Burdened By Tax Questions Was Graf Aware Of Her Father’s Murky Tax-Evasion Schemes?

Nesha Starcevic Associated Press

Was Steffi Graf an innocent victim of her father’s murky tax-evasion schemes? Was Germany’s tennis star ignorant of the machinations? How much did she know?

Germans seem to be about evenly divided on the issue of Graf’s innocence, as the tax affair slowly unravels.

In rare television interviews, Graf, 26, has said that she thought her financial and tax affairs were being handled by experts and that she never really knew how much she was worth.

Her father and his tax adviser are in jail, on the orders of a judge who thought they might flee the country to avoid prosecution, and the investigation is spreading beyond the tennis star’s circle.

A commission is investigating whether local politicians gave Graf privileges and allowed her to pay lower taxes.

In a nation with one of the heaviest tax burdens, where high income earners can end up paying more than 50 percent in taxes, such dispensations would be highly unpopular.

The case has contributed to questions about other prominent Germans, especially athletes, and their tax bills.

“The affair has caused deep anger about special tax regulations for stars, especially since normal people pay fines just for being late filing tax returns,” wrote the weekly Die Woche.

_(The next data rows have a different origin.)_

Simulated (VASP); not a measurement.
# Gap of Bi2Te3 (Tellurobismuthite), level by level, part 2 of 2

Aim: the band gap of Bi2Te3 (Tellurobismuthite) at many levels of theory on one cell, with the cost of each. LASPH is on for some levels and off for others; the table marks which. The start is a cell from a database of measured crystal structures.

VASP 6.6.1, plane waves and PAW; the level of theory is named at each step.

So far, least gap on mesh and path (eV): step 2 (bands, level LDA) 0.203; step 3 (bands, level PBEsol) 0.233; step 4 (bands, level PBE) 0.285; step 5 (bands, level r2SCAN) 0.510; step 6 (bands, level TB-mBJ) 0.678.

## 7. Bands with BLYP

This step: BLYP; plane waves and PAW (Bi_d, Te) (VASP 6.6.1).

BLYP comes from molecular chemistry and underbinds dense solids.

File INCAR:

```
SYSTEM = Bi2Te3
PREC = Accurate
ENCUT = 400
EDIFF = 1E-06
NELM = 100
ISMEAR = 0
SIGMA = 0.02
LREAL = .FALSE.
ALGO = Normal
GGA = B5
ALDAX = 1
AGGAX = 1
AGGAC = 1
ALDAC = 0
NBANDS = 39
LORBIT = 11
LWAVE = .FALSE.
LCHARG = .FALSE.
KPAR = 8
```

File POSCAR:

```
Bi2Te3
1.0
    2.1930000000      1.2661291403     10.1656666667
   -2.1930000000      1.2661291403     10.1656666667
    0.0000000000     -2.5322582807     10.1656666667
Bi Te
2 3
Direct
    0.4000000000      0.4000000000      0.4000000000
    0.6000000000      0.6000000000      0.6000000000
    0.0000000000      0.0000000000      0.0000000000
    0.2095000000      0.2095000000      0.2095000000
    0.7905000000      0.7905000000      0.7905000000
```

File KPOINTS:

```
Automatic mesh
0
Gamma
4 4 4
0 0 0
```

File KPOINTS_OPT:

Some news media defended Graf. The conservative Bunte asked whether Germany had become ungrateful and forgotten everything Graf had done for the country.

Others were less forgiving.

“Once built up, Steffi Graf is now being dismantled. She has disappointed expectations that she did not raise herself. She is paying the price for having to be someone else than herself. She was used: by the greed of her father and the greed of the market,” Die Woche said.

A survey conducted for Die Woche in October showed Germans evenly split on whether Graf knew about the reported tax-evasion schemes.

But two-thirds still thought she was good for Germany’s image, and three-quarters thought she didn’t belong in jail. A majority considered her father the main culprit in the tax affair.

Her father, Peter Graf, has been in investigative custody since Aug. 2. His tax adviser, Joachim Eckardt, was arrested in September. Steffi Graf was interrogated twice.

Peter Graf has never enjoyed a good reputation in Germany, where he is seen as a greedy, ambitious, domineering father, who drove his daughter hard. Accusations have come from former associates that he also abused Steffi, beating and kicking her during practice.

Since his arrest, stories have described Peter Graf carrying away large sums of cash in plastic bags - appearance money given under the table to his daughter.

Steffi’s earnings from sponsorship deals were allegedly spread through several shell companies based in the Netherlands and the Netherlands Antilles, according to leaked details of the investigation.

Prosecutors believe that more than $35 million of Steffi’s earnings were shunted into foreign accounts.

Unlike many other German sports stars, Steffi did not move her official residence to a tax haven abroad. Formula One champion Michael Schumacher lives in Monte Carlo, tennis star Michael Stich in neighboring Austria. Boris Becker, another tennis star, only recently moved his official residence from Monte Carlo back to Germany.

Authorities recently cracked down on a number of soccer players who used a loophole to live and pay lower taxes in neighboring Belgium while playing for German clubs.

Some media reports have said that Graf was given tax allowances after her family hinted several years ago that she might move abroad. Lawmakers in her native state of Baden-Wuerttemberg are investigating whether local authorities allowed the Grafs to pay a lump sum in taxes, far below the amount due on the star’s real earnings.

During her career, Graf is believed to have earned more than $120 million.

Graf, who currently shares the No. 1 ranking with Monica Seles, won the French and U.S. opens and Wimbledon this summer, then skipped several tournaments and lost in the first round in Brighton last month.